Trump looks after his core voters
Rejection of Paris accord is about cultivating the narrow base of supporters who put the president into power says Peter Baker
By a ratio of more than five-to-one, Americans in one recent poll said the United States should participate in the Paris climate change agreement that President Donald Trump pulled out of on Thursday. Even a majority of Republicans agreed.
But in Trump’s calculation, withdrawing from the accord will be a political winner.
The decision highlighted Trump’s broader political gamble as he seeks to build a presidency that can succeed in midterm elections next year and, ultimately, in 2020 when he is up for re-election. It is a strategy predicated not on attracting new supporters, but on cultivating the narrower conservative base that delivered him to the White House.

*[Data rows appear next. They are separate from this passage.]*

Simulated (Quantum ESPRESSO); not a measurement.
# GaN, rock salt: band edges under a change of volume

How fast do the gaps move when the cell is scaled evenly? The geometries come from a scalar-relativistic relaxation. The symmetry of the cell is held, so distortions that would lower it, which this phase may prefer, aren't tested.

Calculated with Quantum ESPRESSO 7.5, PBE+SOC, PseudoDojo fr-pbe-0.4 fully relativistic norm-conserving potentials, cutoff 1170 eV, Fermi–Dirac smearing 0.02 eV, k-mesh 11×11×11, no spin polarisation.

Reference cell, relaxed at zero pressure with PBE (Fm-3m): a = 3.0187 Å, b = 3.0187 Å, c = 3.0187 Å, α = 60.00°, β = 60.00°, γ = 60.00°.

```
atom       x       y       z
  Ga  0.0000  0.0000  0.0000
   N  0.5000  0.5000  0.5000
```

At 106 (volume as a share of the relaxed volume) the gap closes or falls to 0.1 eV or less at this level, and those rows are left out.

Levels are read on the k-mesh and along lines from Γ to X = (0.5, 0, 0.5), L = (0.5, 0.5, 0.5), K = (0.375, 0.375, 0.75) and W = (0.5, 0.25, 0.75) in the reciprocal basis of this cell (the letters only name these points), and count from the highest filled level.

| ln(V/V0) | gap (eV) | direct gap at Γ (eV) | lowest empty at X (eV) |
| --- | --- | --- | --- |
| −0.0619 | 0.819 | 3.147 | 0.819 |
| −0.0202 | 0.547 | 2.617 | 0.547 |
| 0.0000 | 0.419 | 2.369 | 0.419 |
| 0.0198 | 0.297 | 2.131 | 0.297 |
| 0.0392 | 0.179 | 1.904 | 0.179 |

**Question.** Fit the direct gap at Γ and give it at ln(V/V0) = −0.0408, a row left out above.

Not everyone in the White House agrees with this approach. But when it came to the Paris accord, Trump accepted the argument advanced by Stephen Bannon, his chief strategist, that he must stick to his nationalist and populist roots or jeopardise his political future. Trump is not going to win over Democrats and most independents, Bannon maintained, so the imperative is to retain the voters who pulled the lever for him last year.
This is a daring and risky strategy for a president whose jobapproval rating remains stuck around 40 per cent in many polls. Most presidents seek to widen their support while in office, reaching out to the centre – if not to the other party. Trump, however, is the first president in the history of polling to govern without the support of a majority of the public from the start of his tenure. In effect, Trump is doubling down on presiding as a minority president, betting that when the time comes, his fervent supporters will matter more, especially clustered in key Midwest states.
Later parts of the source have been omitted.